What Can We Learn From Dennis Ritchie?

As we noted earlier this week, one of the founding fathers of UNIX and the creator of C, Dennis Ritchie, passed away last weekend. While I feel that many in computer science and related fields knew of Ritchie’s importance to the growth and development of, well, everything to do with computing, I think it’s valuable to look back at his accomplishments and place him high in the CS pantheon already populated by Lovelace, Turing, and (although this crowing will be controversial, at least until history has its say) the recently-departed Steve Jobs.

UNIX was one of the first multi-user operating systems, allowing scientists and researchers to share computer time on what were traditionally batch-based machines. The concept of multi-user and multitasking were of great interest to researchers simply because of the time required to write, run, and receive the output of batch programs. Computer time, in batch mode, was expensive, as this anecdote illustrates:

While mulling over the problems of operating systems in 1969, [Ken] Thompson [the co-creator of Unix] in his spare time developed a computer game called “Space Travel.” The game simulated the motion of the planets in the solar system. A player could cruise between the planets, enjoy the scenery, and even land the ship on the planets and moons.

The game, first written on Multics and then transliterated into Fortran for the GECOS operating system, ran on a GE 635 computer. The game’s display was jerky and hard to control because the player had to type commands to control the ship. Also, it cost about $75 in CPU time on the big GE 635, a cost that hardly endeared it to management.

At $75 a game, especially in 1960s dollars, it was hard for a hacker to have any fun. Dennis Ritchie and Thompson worked together to build UNIX as a hacker’s paradise, a place to test small programs and share the results. He was a physicist and mathematician by training but entered the nascent world of mainframe and micro-computing at just the right time. The 1960s and 1970s were a time of great change in the way computing interacted with the world. Whereas the the common view was that “These darn computers are going to mess up my phone bill,” in reality computers were messing up the status quo. In a few short years paper records were slowly eroded by computation, telephone switches were changing from wild, steampunk octopi into a quasi-mechanical system of routers and terminals. Bell Labs was at the forefront of it all, tasked with connecting the world through copper wire. Most important, what he was doing was difficult, something we forget in the days of drag-and-drop, autocompleting IDEs.

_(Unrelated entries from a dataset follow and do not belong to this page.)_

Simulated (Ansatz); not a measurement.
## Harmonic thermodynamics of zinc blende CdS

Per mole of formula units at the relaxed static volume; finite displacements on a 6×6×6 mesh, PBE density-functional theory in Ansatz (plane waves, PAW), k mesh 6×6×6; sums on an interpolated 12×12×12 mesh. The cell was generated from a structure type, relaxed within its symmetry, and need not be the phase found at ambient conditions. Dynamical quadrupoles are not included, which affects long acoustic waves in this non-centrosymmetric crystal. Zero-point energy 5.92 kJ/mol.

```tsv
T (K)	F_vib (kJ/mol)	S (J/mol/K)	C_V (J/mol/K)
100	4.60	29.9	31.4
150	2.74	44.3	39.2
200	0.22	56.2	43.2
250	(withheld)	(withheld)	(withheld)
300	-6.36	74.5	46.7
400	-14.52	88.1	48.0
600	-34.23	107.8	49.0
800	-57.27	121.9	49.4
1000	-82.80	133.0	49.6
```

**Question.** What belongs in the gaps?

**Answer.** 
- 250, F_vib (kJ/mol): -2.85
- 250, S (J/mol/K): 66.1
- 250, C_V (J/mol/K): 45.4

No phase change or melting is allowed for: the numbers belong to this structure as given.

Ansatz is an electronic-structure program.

The key to UNIX was the concept of sharing. The OS was begin in 1969 as a reaction to Bell Labs shutting down Thompson and Ritchie’s favorite operating system, Multics. With the cooperation of multiple organizations including MIT, a group of four New Jersey Bell Labs programmers began working on a neglected PDP-7 machine where they ported the Space Travel game and began to build out a file system in order to save games. Slowly, a command structure that anyone familiar with modern Linux would understand accreted around this file system. Slowly word of UNIX trickled out of the small cabal of original users and in 1971 the Bell Labs patent filing office began using it to format documents for printing using nroff.

It is also important to note that Linus Torvalds was born in 1969, making him a prime candidate to reap the benefits of what you could term the UNIX Age. To come of age in the tumult of a new industry is important and Gates, Torvalds, and Ritchie all were excellent examples of this.

Ritchie went on to create a number of other improvements and, in the development of the C operating system, gave the world its first multi-machine, cross-compatible coding standard that anyone, from a grizzled machine language veteran to a young student in Helsinki, could use and understand. The UNIX source code was passed from programmer to programmer like holy writ even after AT&T refused to make it available to education institutions. It was written in C with some of its core components written in machine language in order to shave off time, cycles, and most important, to retain an elegance that Ritchie and Thompson inculcated through cross-pollination of ideas. No one man, not even Ritchie, understood the complexity of the beast that became UNIX and that was by design. The goal was simplicity up front and complexity in the back, a model that everyone in computing would do well to emulate.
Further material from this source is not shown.